Wednesday, September 11, 2019

A Mercy by Toni Morrison


It is the 1680's in the United States.  A farmer/trader has carved out a smallholding for himself, after starting in poverty.  He advertises for a wife and is pleasantly surprised with the young, beautiful woman who arrives.  As he is on the road so much, he needs servants to help her run his farm while he is gone.  He doesn't like having male servants, so he has three female ones.

Lina is the oldest, a woman who came to him after being misused in her prior life.  She has no desire for marriage or a man and is devoted to her mistress and Sir as he is known.  The mistress starts off very remote to Lina but as they are left on their own so much and as Lina helps her through her pregnancies and births, and as she grieves with the mistress over the deaths of all her children, they become close.

Sorrow is someone no one knows much about.  She is a white woman who grew up on her father's boat and after he died, was cast ashore with no idea how to survive.  She ended up at Sir's estate after the sons of her rescuers were taking too much interest in her.  Most consider Sorrow to be mentally challenged but she sees the world around her through a different filter than others do. 

Florens is the newest member, a slave girl who Sir accepted as partial payment of a loan rashly given to a plantation owner.  She is only six when she arrives; her mother having pushed her forward when Sir looked over the possible individuals the plantation owner was willing to give up.  Florens is attached to Lina, who sees Florens as the child she'll never have.  The mistress accepts her but also resents having this living child while her own have all died. 

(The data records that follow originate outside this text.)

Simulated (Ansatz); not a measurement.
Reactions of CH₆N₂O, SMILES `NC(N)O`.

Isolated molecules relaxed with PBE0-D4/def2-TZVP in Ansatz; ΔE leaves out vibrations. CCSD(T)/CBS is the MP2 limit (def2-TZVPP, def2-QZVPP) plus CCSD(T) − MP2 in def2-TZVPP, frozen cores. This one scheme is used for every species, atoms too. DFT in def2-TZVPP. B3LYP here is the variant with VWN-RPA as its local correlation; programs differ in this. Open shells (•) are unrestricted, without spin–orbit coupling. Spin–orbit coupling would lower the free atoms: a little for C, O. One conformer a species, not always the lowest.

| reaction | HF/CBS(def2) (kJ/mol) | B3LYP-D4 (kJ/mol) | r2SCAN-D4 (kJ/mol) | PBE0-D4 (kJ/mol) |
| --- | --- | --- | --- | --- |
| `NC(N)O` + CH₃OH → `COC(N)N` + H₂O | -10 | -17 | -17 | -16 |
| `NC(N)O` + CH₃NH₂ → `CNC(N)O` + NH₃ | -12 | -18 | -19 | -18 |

A crisis occurs when smallpox attacks the farm.  Sir is in the process of having a big stately house built.  The pox spreads quickly through the farm's occupants, and it is decided that only the blacksmith who came to build the gates has a chance of healing everyone.  Florens is dispatched on her own to find him and bring him back, even though Lina distrusts him as she suspects that Florens has become infatuated with him.

Morrison has written a haunting tale that not only describes daily life in the time period with owners, indentured servants, slaves and children taken in after death removes their parents.  Slavery is shown for its cruelty and for the sacrifice that slave women often took; pushing their children forward to be taken out of cruel situations when they believe another situation might be better.  Of course the children see it only as rejection and many spend their lives trying to replace that motherly love and the sense of trust that is snatched away.  This book is recommended for readers of literary fiction.